MIT researchers hope to speed up networking inside the data centre with concepts that will look familiar to old networking hacks: they propose a central arbiter for network traffic that picks out a predetermined path before a packet is transmitted.
The boffins call the scheme Fastpass, and its other characteristic is that the central arbiter also decides when each packet can best be transmitted.
With the help of Facebook, which provided a chunk of its data centre network for the tests, the Fastpass group says it was able to achieve a reduction in queue lengths from 4.35 MB to 18 KB, a 5,200 times reduction in “the standard deviation of per-flow throughput with five concurrent connections”, and 2.5 times reduction in TCP retransmissions in Facebook's test network.
In this paper, to be delivered at SIGCOMM'2014 in Chicago in August, the researchers explain their reasoning: “Current data center networks inherit the principles that went into the design of the Internet, where packet transmission and path selection deci-sions are distributed among the endpoints and routers. Instead, we propose that each sender should delegate control—to a centralised arbiter—of when each packet should be transmitted and what path it should follow.”
This, they argue, “allows endpoints to burst at wire-speed while eliminating congestion at switches.”
The three components to Fastpass are:
- The timeslot allocation algorithm, which decides when packets are sent;
- The path assignment algorithm, which assigns packets to paths between switches; and
- A control protocol for the arbiter, handling messages from arbiters to endpoints, and providing a replication strategy in case of arbiter or network failures.
Fastpass relies on code running both at the arbiter and at the endpoints, communicating over a dedicated Fastpass Control Protocol (FCP). The endpoints call send() or sendto() to the arbiter, which tells the endpoint when it can send and by which path.

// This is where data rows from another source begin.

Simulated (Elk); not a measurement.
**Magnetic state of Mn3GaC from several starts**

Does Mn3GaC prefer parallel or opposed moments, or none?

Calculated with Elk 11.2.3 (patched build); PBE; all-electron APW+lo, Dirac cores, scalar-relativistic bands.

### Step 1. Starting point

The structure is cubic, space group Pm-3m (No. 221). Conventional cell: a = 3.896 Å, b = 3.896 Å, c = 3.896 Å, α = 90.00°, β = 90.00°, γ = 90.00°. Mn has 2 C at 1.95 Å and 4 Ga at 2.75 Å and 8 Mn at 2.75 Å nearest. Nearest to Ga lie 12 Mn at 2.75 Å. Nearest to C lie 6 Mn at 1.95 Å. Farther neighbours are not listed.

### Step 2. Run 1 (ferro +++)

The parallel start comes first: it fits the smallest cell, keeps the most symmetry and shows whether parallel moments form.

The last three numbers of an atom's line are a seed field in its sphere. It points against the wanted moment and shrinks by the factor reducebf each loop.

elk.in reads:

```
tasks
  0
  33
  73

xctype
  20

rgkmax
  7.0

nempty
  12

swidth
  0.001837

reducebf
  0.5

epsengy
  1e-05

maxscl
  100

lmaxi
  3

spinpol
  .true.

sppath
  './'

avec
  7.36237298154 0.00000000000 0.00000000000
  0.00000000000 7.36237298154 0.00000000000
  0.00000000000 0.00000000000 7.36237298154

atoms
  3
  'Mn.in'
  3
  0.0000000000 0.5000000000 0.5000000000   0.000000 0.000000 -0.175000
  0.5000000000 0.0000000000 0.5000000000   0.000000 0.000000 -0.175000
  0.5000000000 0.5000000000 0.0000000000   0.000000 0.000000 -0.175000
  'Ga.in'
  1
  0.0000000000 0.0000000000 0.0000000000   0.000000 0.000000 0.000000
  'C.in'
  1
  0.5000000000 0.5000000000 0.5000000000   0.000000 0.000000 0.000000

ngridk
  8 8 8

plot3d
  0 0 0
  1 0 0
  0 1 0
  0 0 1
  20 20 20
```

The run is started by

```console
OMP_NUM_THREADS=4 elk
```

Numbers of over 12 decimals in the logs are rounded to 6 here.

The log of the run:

In other words, Fastpass is an attempt to introduce a determinism in the non-deterministic world of Ethernet at layer 2 and IP-based routing above.
As the image below shows, at the endpoint the FCP sits between the networking stack and the NIC. Before the endpoint sends data, the arbiter gives instructions on scheduling and path.
Fastpass captures networking data before it reaches the NIC. Image: MIT
“Because the arbiter has knowledge of all endpoint demands, it can allocate traffic according to global policies that would be harder to enforce in a distributed setting. For instance, the arbiter can allocate time-slots to achieve max-min fairness, to minimise flow completion time, or to limit the aggregate throughput of certain classes of traffic.When conditions change, the network does not need to converge to a good allocation – the arbiter can change the allocation from one timeslot to the next”, the researchers write.
They also claim that the system is highly scalable. The arbiter implementation can currently run on up to eight cores, and they say an eight-core arbiter can schedule 2.21 Tbps of traffic.